Media Buyers Can Drive Incremental Performance with a Focus on Creative

Susan Kravits
Written by Susan Kravits
Head of Commercial Partnerships Americas, US

Media buying teams are adding a major new dimension to their plans: creative. In the past, creative agencies would deliver pre-baked assets to media agencies. Media teams focused on targeting and placement, not creative. A wave of new innovations from AI to streaming is changing that norm and providing opportunities for incremental growth.

To make the most of these innovations, media agencies need a process for building creative pilots and measurement into their standard workflow so they can collaborate with creative teams and scale. Opportunities to improve creative in the media buying process tend to still be treated as one-off pilots, using incremental budget. What’s more, many of these changes to creative don’t work their way back to the creative teams, so the new insights and performance results aren’t built into the creative process.

Building in a more structured way to pilot to scale and measure the performance of different creative options will help media teams drive higher performance and ensure that creative can be an active part of the process. 

The New Wave of Creative Opportunities for Media Teams

Creatives are no longer static elements to be trafficked, they are clay, to be molded into different formats and served in different ways.  Technologies like AI and DCO can reshape and reformat ads from discrete parts while streaming and serving ads more quickly and with higher quality – all of which should be tested and measured to see how it affects incremental performance.

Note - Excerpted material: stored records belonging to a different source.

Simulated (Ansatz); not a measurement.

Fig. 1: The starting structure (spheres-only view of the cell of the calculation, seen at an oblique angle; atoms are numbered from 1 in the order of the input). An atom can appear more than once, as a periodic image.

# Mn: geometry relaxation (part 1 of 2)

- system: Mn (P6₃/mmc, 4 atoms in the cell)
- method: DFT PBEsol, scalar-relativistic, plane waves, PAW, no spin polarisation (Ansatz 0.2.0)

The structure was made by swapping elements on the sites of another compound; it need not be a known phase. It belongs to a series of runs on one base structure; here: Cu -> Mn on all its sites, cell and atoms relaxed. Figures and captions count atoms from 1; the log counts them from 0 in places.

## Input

Some examples of creative opportunities in the media buying process include:

  • Wider variety of formats: Tech companies are using new tools including DCO and AI to build new sizes to fit requirements for social platforms and custom formats for channels like CTV using pre-existing assets.
  • Unique experiences: Custom ad types can push creative to new limits, taking over a page, including interactivity and more.
  • Personalized text and imagery: Dynamic creative optimization can take a set of text and images and build targeted messages based on behavioral data
  • Higher quality and faster load times: Streaming delivers video ads in a fraction of the time that traditional download does, and with no lag. 

 

These are just a few ways that media teams can get higher performance from creative, and new concepts are emerging all the time. Kargo just released Narrative, which uses AI to assemble CTV ads from still and audio assets. Fluency makes it easy to dynamically assemble ads in seconds. Ripl animates static content. 

These examples and many others on the market today put the power of creative development in the hands of media teams. 

New Catalysts for Collaboration

Ideally, these innovations and others like them will bring creative and media teams closer together, so they can collaborate on ways to maximize the performance of new creative and ad delivery technologies. If creative teams deliver assets that are ready to be reshaped and reimagined, media teams are better set up to test creative opportunities downstream. And if media teams provide transparent performance insights back to creative teams, they can refine their approach to get even higher performance in the future. 

To get the most out of high performance creative design and delivery:

Collaborate from the beginning: Ideally, a brand will share information about new technology that media teams want to test with creative teams. Streaming ad delivery makes it easy for brands to deliver high quality video that loads instantly, opening up new placements and sizes for video. If creative teams know media teams want to use this innovation, they can design for it and get even higher performance than if media teams repurpose preexisting creative.

Work with vendors: Today, vendors are a source of inspiration and can share best practices about what works best and what drives the highest incremental lift. Brands that allow their creative and media teams to work directly with vendors often get better results.

Measure performance: Understanding exactly how these new innovations deliver better performance is critical. Media teams can show the value of what they are testing so they can increase their scope. Creative teams can get insights that drive more focused design in the future, and everyone can work together based on common KPIs.

It can be hard to change roles and norms that have been in place for decades, but it can also be rewarding. When creative and media teams have a collaborative relationship built on testing innovations and measuring lifts in performance, they can create a positive flywheel that powers higher performance now and in the future.